Re: generic plans and "initial" pruning

From: David Rowley <dgrowleyml(at)gmail(dot)com>
To: Amit Langote <amitlangote09(at)gmail(dot)com>
Cc: Robert Haas <robertmhaas(at)gmail(dot)com>, Tom Lane <tgl(at)sss(dot)pgh(dot)pa(dot)us>, PostgreSQL-development <pgsql-hackers(at)postgresql(dot)org>
Subject: Re: generic plans and "initial" pruning
Date: 2022-04-01 01:31:54
Message-ID: CAApHDvp_DjVVkgSV24+UF7p_yKWeepgoo+W2SWLLhNmjwHTVYQ@mail.gmail.com
Views: Raw Message | Whole Thread | Download mbox | Resend email
Thread:
Lists: pgsql-hackers

On Thu, 31 Mar 2022 at 16:25, Amit Langote <amitlangote09(at)gmail(dot)com> wrote:
> Rebased.

I've been looking over the v8 patch and I'd like to propose semi-baked
ideas to improve things. I'd need to go and write them myself to
fully know if they'd actually work ok.

1. You've changed the signature of various functions by adding
ExecLockRelsInfo *execlockrelsinfo. I'm wondering why you didn't just
put the ExecLockRelsInfo as a new field in PlannedStmt?

I think the above gets around messing the signatures of
CreateQueryDesc(), ExplainOnePlan(), pg_plan_queries(),
PortalDefineQuery(), ProcessQuery() It would get rid of your change of
foreach to forboth in execute_sql_string() / PortalRunMulti() and gets
rid of a number of places where your carrying around a variable named
execlockrelsinfo_list. It would also make the patch significantly
easier to review as you'd be touching far fewer files.

2. I don't really like the way you've gone about most of the patch...

The way I imagine this working is that during create_plan() we visit
all nodes that have run-time pruning then inside create_append_plan()
and create_merge_append_plan() we'd tag those onto a new field in
PlannerGlobal That way you can store the PartitionPruneInfos in the
new PlannedStmt field in standard_planner() after the
makeNode(PlannedStmt).

Instead of storing the PartitionPruneInfo in the Append / MergeAppend
struct, you'd just add a new index field to those structs. The index
would start with 0 for the 0th PartitionPruneInfo. You'd basically
just know the index by assigning
list_length(root->glob->partitionpruneinfos).

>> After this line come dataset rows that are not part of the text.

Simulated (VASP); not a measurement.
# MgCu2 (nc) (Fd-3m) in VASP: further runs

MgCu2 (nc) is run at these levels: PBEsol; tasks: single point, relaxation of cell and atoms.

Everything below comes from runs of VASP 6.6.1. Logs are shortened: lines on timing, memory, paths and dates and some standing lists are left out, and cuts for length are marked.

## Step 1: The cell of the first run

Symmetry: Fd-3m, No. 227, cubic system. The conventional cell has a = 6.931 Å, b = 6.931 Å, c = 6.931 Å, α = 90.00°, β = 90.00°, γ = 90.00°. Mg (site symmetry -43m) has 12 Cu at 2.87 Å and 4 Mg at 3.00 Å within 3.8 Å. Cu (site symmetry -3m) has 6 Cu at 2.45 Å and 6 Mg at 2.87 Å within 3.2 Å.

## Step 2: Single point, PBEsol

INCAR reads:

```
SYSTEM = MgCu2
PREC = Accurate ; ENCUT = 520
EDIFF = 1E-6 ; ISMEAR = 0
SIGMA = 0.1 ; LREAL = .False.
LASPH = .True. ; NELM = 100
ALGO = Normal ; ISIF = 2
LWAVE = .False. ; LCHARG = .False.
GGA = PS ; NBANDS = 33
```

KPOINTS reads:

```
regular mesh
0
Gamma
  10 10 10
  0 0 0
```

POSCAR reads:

You'd then assign the root->glob->partitionpruneinfos to
PlannedStmt.partitionpruneinfos and anytime you needed to do run-time
pruning during execution, you'd need to use the Append / MergeAppend's
partition_prune_info_idx to lookup the PartitionPruneInfo in some new
field you add to EState to store those. You'd leave that index as -1
if there's no PartitionPruneInfo for the Append / MergeAppend node.

When you do AcquireExecutorLocks(), you'd iterate over the
PlannedStmt's PartitionPruneInfo to figure out which subplans to
prune. You'd then have an array sized
list_length(plannedstmt->runtimepruneinfos) where you'd store the
result. When the Append/MergeAppend node starts up you just check if
the part_prune_info_idx >= 0 and if there's a non-NULL result stored
then use that result. That's how you'd ensure you always got the same
run-time prune result between locking and plan startup.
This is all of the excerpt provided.